3 June, 2008

I haven’t been letting the grass grow under my feet this year. March saw me make my first hop over to Ireland, for a weekend of debauchery in Dublin, followed a week later by my ‘epic’ three week trip to the U.S. (well, the account of it was certainly epic…). Having been back in Britain for a little under a month, I was back on a plane, this time however travelling to a different country in the same nation.

I’ve been posting on a forum dedicated to the Manic Street Preachers for a few years now, and when a North of England meet up was mooted, I decided to book a flight and a hotel. If I’m being honest, I’m not entirely sure why; I’d already spent a fair amount of money on travel, but I suspect that part of my brain that rails against everything I think I know is right was having one of its mad half hours. Maybe I just wanted to meet new people.

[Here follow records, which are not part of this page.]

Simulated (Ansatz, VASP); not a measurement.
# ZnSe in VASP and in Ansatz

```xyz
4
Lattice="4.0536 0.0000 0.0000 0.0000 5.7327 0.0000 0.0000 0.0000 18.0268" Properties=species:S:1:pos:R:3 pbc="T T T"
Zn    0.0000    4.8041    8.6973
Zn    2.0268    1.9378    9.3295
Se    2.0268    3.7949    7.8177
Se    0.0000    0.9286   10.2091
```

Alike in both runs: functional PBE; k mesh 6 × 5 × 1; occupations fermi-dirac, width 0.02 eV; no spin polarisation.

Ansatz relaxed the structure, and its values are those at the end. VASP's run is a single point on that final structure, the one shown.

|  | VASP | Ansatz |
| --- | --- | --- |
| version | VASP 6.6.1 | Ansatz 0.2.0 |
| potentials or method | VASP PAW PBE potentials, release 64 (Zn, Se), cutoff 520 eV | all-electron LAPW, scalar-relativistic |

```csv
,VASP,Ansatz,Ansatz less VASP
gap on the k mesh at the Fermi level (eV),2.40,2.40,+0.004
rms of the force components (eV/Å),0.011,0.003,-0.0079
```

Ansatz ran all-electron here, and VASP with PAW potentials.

Due to a bizarre and unlikely chain of events, Rangers, the team I support, managed to reach the UEFA cup final, which just happened to be held on the Wednesday before the meet up, in Manchester. I tried desperately to get a ticket, by fair means and foul, but it wasn’t meant to be. I had formulated a strategy of getting down to Lancashire on the Wednesday evening and staying there until the weekend, but ultimately I had no need of them. Instead, I opted to try and get into Ibrox, which had been opened by the club for fans to watch the game live on a jumbo screen TV, apparently the biggest in the World, which had been hired for the occasion. 25,000 fans would be granted entry to the stadium on a first come first served basis, with doors opening at 6pm, giving me ample time to get there from work.

The doors did open slightly early, due to the masses congregating outside (apparently some fans did camp overnight), and while I did managed to get into the ground, my view of the big screen wasn’t great.

Looking towards the Copland Road stand.

The main stand.

The above picture was taken just before half time, when I left the ground. I was cold (having left my jacket in the car), I was hungry (the concourses had completely sold out of food), and I could hardly see the bloody game. Surmising that the roads would be quiet because of the game, I ran back to the car, and made it home five minutes after the restart. It was listening to the radio I heard the first news of the trouble in Manchester, and I felt a sense of impending doom.

The game, if you don’t know, finished 2-0 to Zenit St. Petersburg. I don’t know if I’ll ever see Rangers play in a European final again, so it was particularly hard to take. What was worse however, was the behaviour of some people wearing Rangers colours. I say ‘wearing colours’ as I’m not convinced that all fo them were Rangers fans, and secondly, those that were are not supporters of the club. If they were, they’d think twice about dragging the reputations of the club and the country through the gutter. The fallout from the final has been interesting, if uncomfortable to experience as a Rangers fan.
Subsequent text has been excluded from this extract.